It’s clear that we are in the midst of a resurgence of militarism in Britain.
The government presents these pro-military schemes as an attempt to encourage understanding and appreciation for the armed forces. But, with a 2008 Mori poll finding 81 per cent of the British public already view the military favourably, David Gee, co-founder of the activist organisation Forces Watch, is unconvinced.
Rather, he argues these recent policy initiatives are a direct response to the public’s increasing opposition to an aggressive foreign policy, in particular the wars in Iraq and Afghanistan.
In 2009 the Chief of Defence Staff Jock Stirrup claimed that the Taliban’s roadside bombs were less of a threat to troops’ morale than the “declining will” among the public to support the war.
Tellingly, Stirrup added: “Support for our service men and women is indivisible from support for this mission.”
Unusually for a peace activist, Gee spends time looking at the role of popular culture, quoting cultural theorists like Guy Debord, Levi-Strauss and Slavoj Zizek.
He has a particular interest in Hollywood and how films with “violent romance quests” at their heart encourage audiences to form a positive view of the military and regenerative violence.
But while he notes that research shows war films as a key influence on British infantry recruits’ decision to enlist, he also explains how films like Avatar and The Hunger Games provide dissenting narratives.
Formed in 2011, Veterans for Peace UK is also working to counter pro-war propaganda, sending former soldiers into schools to teach children about the reality of war. “Simply put, we ought to know what war is, at the very least, before deciding whether or not to lend its support,” argues Gee.
While the parliamentary defeat for the government on their proposed attack on Syria was a huge victory for the anti-war movement, Gee is fully aware of the power disparity between the resistance and the Establishment.

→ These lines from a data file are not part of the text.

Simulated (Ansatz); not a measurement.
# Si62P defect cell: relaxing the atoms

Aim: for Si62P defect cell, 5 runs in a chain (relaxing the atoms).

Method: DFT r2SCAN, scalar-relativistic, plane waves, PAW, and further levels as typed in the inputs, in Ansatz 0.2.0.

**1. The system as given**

“It might have failed to win our support for its recent wars but the government’s power to elicit public compliance and shape social culture through the education system, the media, and legislation is prodigious,” he notes.
Spectacle, Reality, Resistance is a short book but it’s important in inspiring anyone interested in exploring the increasing militarisation of society and learning about those opposing it.